Reporting from the Gulf Coast

by Catherine Schmitt

A few months ago I wrote a story (with Heather Deese) about potential effects of the Deepwater Horizon disaster on the Gulf of Maine. One of the reasons why I wrote this story was to remind people that the seas and gulfs of the world are one big ocean. That’s why Earth is called The Blue Planet. The oceans are connected by currents and jet streams, and the birds, fish, and mammals who travel between them.

But what happens in the Gulf is important for reasons besides how our own backyard or favorite fish might be affected. People who live in the coastal communities of Texas, Louisiana, Mississippi, Alabama, and the Florida Panhandle rely heavily on just a few industries: petroleum, seafood, tourism. This portrait is not so different in Maine. We share their vulnerabilities, and we need to pay attention to their experiences and support them as they continue to recover and rebuild from multiple disasters.

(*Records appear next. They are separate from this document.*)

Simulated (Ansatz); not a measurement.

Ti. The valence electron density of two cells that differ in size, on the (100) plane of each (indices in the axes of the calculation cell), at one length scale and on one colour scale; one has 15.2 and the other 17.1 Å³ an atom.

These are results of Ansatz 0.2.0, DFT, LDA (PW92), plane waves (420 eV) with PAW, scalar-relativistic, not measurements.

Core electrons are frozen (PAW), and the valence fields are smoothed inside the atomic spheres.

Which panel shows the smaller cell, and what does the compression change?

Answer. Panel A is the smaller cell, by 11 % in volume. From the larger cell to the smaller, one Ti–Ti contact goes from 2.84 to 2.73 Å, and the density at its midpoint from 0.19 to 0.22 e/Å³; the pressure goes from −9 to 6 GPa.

If there’s one thing I’ve learned so far, its that I can’t write about the oil disaster without writing about hurricanes, because the Deepwater Horizon explosion and resulting gusher that poured five million barrels of oil into the Gulf of Mexico hit an already injured coast, and so the response and reaction to yet another catastrophe is different, as the first influences the second. Scientists might call it a trophic cascade, in which changes at one level of organization ripple through an entire web. Catastrophes cascade, and people live on.

I think this story continues to have significance and relevance outside of the Gulf Coast, and I plan to do some reporting on the issue in this blog space while I’m in New Orleans for Sea Grant Week, the biennial gathering of the Sea Grant Network.